CHAPTER 29. THE NAVIGATOR.

Not only is Flinders to be regarded as a discoverer whose researches completed the world's knowledge of the last extensive region of the habitable globe remaining in his time to be revealed; not only as one whose work was marked by an unrivalled exactitude and fineness of observation; but also as one who did very much to advance the science of navigation in directions calculated to make seafaring safer, more certain, with better means and methods at disposal. Malte-Brun declared, when he died, that "the geographical and nautical sciences have lost in the person of Flinders one of their most brilliant ornaments,"* and that criticism, coming from a foreign critic than whom there was no better informed savant in Europe, was no mere piece of obituary rhetoric. (* Annales des Voyages 23 268.)

In 1805 he wrote a paper on the Marine Barometer, based upon observations made during his Australian voyages. The instrument employed was one which had been used by Cook; Flinders always kept it in his cabin. He was the first to discover, and this essay was the first attempt to show, the connection between the rise and fall of the barometer and the direction of the wind. Careful observation showed him that where his facts were collected the mercury of the barometer rose some time before a change from landbreeze to seabreeze, and fell before the change from seabreeze to landbreeze. Consequently a change of wind might generally be predicted from the barometer. The importance of these observations was at once recognised by men connected with navigation. As the Edinburgh Review wrote, dealing with Flinders' paper when presented before the Royal Society on March 27th, 1806:* "It is very easy for us, speculating in our closet upon the theory of winds and their connection with the temperature, to talk of drawing a general inference on this subject with confidence. But when the philosopher chances to be a seaman on a very dangerous coast, it will be admitted that the strength of this confidence is put to a test somewhat more severe; and we find nevertheless that Captain Flinders staked the safety of his ship and the existence of himself and his crew on the truth of the above proposition." (* Edinburgh Review, January, 1807; Flinders' Paper, "Observations on the Marine Barometer," was published in the Philosophical Transactions of the Royal Society, Part 2 1806.) Nowadays, indeed, the principal use of a barometer to a navigator aboard ship is to enable him to anticipate changes of wind.

Not less important were his experiments and writings upon variations of the compass aboard ship. The fact that the needle of a compass showed deviations on being moved from one part of a ship to another had been observed by navigators in the eighteenth century, but Flinders was the first to experiment systematically to ascertain the cause and to invent a remedy.* (* For the history of the matter see Alexander Smith's Introduction to W. Scoresby's Journal of a Voyage to Australia for Magnetic Research, 1859.)

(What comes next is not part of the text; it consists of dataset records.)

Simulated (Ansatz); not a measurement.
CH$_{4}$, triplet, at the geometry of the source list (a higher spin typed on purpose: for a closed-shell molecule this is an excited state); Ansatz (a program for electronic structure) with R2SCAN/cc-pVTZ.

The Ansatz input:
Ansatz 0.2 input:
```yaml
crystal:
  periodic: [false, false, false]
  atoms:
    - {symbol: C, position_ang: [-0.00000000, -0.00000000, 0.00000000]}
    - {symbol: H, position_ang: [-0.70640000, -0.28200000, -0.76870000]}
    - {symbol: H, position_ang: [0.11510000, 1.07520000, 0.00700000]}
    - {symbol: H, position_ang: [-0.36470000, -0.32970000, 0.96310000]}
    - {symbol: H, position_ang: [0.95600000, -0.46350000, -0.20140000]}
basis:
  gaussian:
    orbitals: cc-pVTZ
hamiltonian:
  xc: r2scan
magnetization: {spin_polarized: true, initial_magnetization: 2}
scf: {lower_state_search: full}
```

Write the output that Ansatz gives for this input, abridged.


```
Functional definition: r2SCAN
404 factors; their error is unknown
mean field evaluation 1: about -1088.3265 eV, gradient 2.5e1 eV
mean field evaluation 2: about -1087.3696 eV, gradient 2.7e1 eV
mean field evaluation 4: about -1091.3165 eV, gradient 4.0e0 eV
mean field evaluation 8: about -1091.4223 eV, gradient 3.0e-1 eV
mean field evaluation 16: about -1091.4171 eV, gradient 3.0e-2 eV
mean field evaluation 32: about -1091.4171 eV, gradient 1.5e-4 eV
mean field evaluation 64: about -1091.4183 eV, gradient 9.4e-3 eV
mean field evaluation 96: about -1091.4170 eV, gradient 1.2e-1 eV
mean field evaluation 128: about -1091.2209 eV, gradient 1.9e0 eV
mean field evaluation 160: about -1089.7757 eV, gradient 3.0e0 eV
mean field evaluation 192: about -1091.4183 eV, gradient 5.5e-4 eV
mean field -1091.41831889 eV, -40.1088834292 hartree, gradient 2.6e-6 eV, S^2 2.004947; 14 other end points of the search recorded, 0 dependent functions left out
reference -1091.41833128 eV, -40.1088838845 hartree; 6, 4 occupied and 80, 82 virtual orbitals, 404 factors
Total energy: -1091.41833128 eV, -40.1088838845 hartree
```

He observed not only that the direction of the needle varied according to the part of the ship where it was placed, but also that a change in the direction of the ship's head made a difference. Further, he found that in northern latitudes (in the English Channel, for instance) the north end of the needle was attracted towards the bow of the ship; whilst in southern latitudes, in Bass Strait, there was an attraction towards the stern; and at the equator there was no deviation. He came to the conclusion that these results were due to the presence of iron in the ship. When he returned to England in 1810, he wrote a memorandum on the subject to the Admiralty, and requested that experiments might be made upon ships of the Navy, with the object of verifying a law which he had deduced from a long series of observations. His conclusion was that "the magnetism of the earth and the attraction forward in the ship must act upon the needle in the nature of a compound force, and that errors produced by the attraction should be proportionate to the sines of the angles between the ship's head and the magnetic meridian." Experiments were made at Sheerness, Portsmouth, and Plymouth on five vessels. He took a keen personal interest in them; and the result was his invention of the Flinders' bar, which is now used in every properly equipped ship in the world. The purpose of the bar, which is a vertical rod of soft iron, placed so that its upper end is level with or slightly above the compass needle, is to compensate for the effect of the vertical soft iron in the ship.* (* See the excellent chapter on "Compasses" in Volume 2 of the British Admiralty's Manual of Seamanship.) Flinders' work upon this technical subject was important even in the days of wooden ships. In this era of iron and steel ships it is regarded by every sailor as of the utmost value.